The 2-1 majority ruled last week that a student-speech case against officials of a New York City college could go to trial after 10 years of litigation. The plaintiffs -– former student journalists at the College of Staten Island -– are seeking only nominal compensatory damages of $1 from each of the defendants and injunctive relief.
There is a triable issue, Judge Guido Calabresi wrote for the majority, as to whether the school president is immune from liability for cancelling a student government election because of content published in a school newspaper.
Chief Judge Dennis G. Jacobs, known as one of the more conservative judges on the court, started his dissent by conceding that “this short opinion of mine does not consider or take into account the majority opinion. So I should disclose at the outset that I have not read it.”
“[T]his is not a case that should occupy the mind of a person who has anything consequential to do,” he fumed. With only nominal damages at stake, he continued,
the majority will impose on a busy judge to conduct a trial on this silly thing, and require a panel of jurors to set aside their more important duties of family and business in order to decide it.
While Jacobs also devoted some space to explaining his disagreement on the merits of the immunity issue, the case presented another opportunity for him to air his disparaging view of nominal damages.
In Amato v. City of Saratoga Springs, 170 F.3d 311 (1999), the 2nd Circuit reversed the dismissal of a police misconduct claim even though the plaintiff would not be able to recover damages of more than $1.
“[W]hile the monetary value of a nominal damage award must, by definition, be negligible,” the opinion said, “its value can be of great significance to the litigant and to society” and “a litigant is entitled to seek symbolic vindication” for violation of constitutional rights.
Jacobs concurred in the result, but said a trial would be “a wasteful imposition on the trial judge and on the taxpayers and veniremen of Saratoga Springs” and, given the “trivial amount at issue,” would “benefit the plaintiff only as an act of spite designed to inflict expense on the municipality and compel deference and attention to himself.”

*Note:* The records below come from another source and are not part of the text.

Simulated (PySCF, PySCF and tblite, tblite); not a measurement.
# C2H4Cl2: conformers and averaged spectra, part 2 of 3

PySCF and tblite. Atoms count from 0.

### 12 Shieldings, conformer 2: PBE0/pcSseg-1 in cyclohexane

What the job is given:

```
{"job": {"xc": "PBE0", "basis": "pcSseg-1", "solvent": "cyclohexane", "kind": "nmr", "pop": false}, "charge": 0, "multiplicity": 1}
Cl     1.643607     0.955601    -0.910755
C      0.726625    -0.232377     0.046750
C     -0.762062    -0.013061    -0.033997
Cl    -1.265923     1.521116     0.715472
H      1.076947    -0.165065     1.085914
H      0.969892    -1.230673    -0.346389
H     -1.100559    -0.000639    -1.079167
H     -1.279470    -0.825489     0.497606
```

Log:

Symbolism obviously continues to have no value for Jacobs. But the U.S. Supreme Court has clearly established nominal damages as a remedy, saying it “recognizes the importance to organized society that [constitutional] rights be scrupulously observed.” Carey v. Piphus, 435 U.S. 247 (1978).
In Jacobs's latest diatribe against nominal damages, which cites his concurrence in Amato, he shows an alarming disrespect for his colleagues by mocking them, in effect, for following the law.